GPU 1 error

Sat Nov 3 22:57:17 EDT 2018

Biswajit Paria <bparia at cs.cmu.edu> wrote:

> I see. I was using it yesterday. It is possible that the CUDA is broken,
> and it is somehow not using the cuda in my home directory. I will try to
> get it to use my local CUDA, otherwise I will wait till Monday.
> 
> Thanks!
> 

Ok I just spent almost 2h playing with GPU1. This is what I have done. I
cleaned the system, NVidia driver to 396.44 and upgraded CUDA to 9.2. I
then cleaned and upgraded all the packages. Note that I didn't want to
install recently release CUDA 10 which is probably still poorly
supported by applications. 

The system works like a swiss watch now but it is likely that all
deep-learning tools are in broken state. You will have to rebuilt
tensor-flow or whatever you were using.

The following two users 

678.5 GiB joliva
513.8 GiB chunlial 

should try to clean their scratch directories or at least e-mail me with
an explanation for such excessive use. I have half-way scripted now this
process for Ansible so I could push this to all GPU nodes but it is
likely that I will inflict lot of pain to people who are running jobs. 

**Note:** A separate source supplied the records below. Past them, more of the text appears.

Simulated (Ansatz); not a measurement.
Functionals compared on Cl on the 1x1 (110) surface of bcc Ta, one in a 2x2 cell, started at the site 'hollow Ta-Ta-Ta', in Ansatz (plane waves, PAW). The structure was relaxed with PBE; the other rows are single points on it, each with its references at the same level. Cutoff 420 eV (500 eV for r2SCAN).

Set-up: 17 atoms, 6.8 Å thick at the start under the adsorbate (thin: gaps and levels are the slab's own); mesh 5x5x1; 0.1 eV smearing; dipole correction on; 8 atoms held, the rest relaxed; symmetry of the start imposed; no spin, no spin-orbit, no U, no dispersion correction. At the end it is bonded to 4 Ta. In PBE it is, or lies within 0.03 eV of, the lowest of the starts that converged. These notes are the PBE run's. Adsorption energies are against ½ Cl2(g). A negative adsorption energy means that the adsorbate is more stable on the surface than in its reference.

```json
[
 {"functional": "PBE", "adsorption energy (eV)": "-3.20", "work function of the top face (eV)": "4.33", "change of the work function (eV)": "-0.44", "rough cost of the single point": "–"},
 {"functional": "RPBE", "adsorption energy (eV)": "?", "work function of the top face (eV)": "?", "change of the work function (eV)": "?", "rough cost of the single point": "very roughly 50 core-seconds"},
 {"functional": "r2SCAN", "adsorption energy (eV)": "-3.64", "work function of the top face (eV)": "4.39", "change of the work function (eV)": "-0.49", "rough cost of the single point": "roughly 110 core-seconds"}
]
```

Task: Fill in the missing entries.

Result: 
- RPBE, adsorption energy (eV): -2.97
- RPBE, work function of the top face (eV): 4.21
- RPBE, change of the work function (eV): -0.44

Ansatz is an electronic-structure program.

We still have a problem on the servers GPU3 and GPU4 which appear to
have dead GPU cards.

Best,
Predrag

> 
> On Sat, Nov 3, 2018, 7:11 PM Predrag Punosevac <predragp at andrew.cmu.edu
> wrote:
> 
> > Biswajit Paria <bparia at cs.cmu.edu> wrote:
> >
> > > Hi Predrag,
> > >
> > > I am trying to use GPU 1, and getting an unusual segmentation fault. The
> > > same code that I was running for two days is now throwing a segmentation
> > > fault. Is it possible to restart GPU1? Doesn't look like anyone else it
> > > using it other than me.
> >
> >
> > Sure if nobody is using it. Are you sure that you were using this
> > machine after I rebooted last week? Those library exception errors are
> > typically due to NVidia 3rd party binary blob drivers which needs to be
> > reinstalled occasionally. I will give a two hours and reboot at the
> > same time when I reboot GPU2. If the driver gets broken it will have to
> > wait Monday.
> >
> >
> >
> > >
> > > Here is stack trace in case you want to have a look:
> > >
> > > Stack trace returned 10 entries:
> > > [bt] (0)
> > > /zfsauton/home/bparia/anaconda3/lib/python3.6/site-packages/mxnet/lib
> > > mxnet.so(+0x31f81a) [0x7feebb24f81a]
> > > [bt] (1)
> > > /zfsauton/home/bparia/anaconda3/lib/python3.6/site-packages/mxnet/lib
> > > mxnet.so(+0x29f33b6) [0x7feebd9233b6]
> > > [bt] (2) /lib64/libpthread.so.0(+0xf680) [0x7fef78319680]
> > > [bt] (3) /lib64/libpthread.so.0(raise+0x2b) [0x7fef7831954b]
> > > [bt] (4) /lib64/libpthread.so.0(+0xf680) [0x7fef78319680]
> > > [bt] (5) /usr/lib64/nvidia/libcuda.so.1(+0xf88d5) [0x7fef304548d5]
> > > [bt] (6) /usr/lib64/nvidia/libcuda.so.1(+0x248914) [0x7fef305a4914]
> > > [bt] (7) /usr/lib64/nvidia/libcuda.so.1(+0x1e4e80) [0x7fef30540e80]
> > > [bt] (8) /lib64/libpthread.so.0(+0x7dd5) [0x7fef78311dd5]
> > > [bt] (9) /lib64/libc.so.6(clone+0x6d) [0x7fef7803bb3d]
> > >
> > >
> > > Thanks in advance!
> > > --
> > > Biswajit Paria
> > > PhD student
> > > Machine Learning Department
> > > Carnegie Mellon University
> >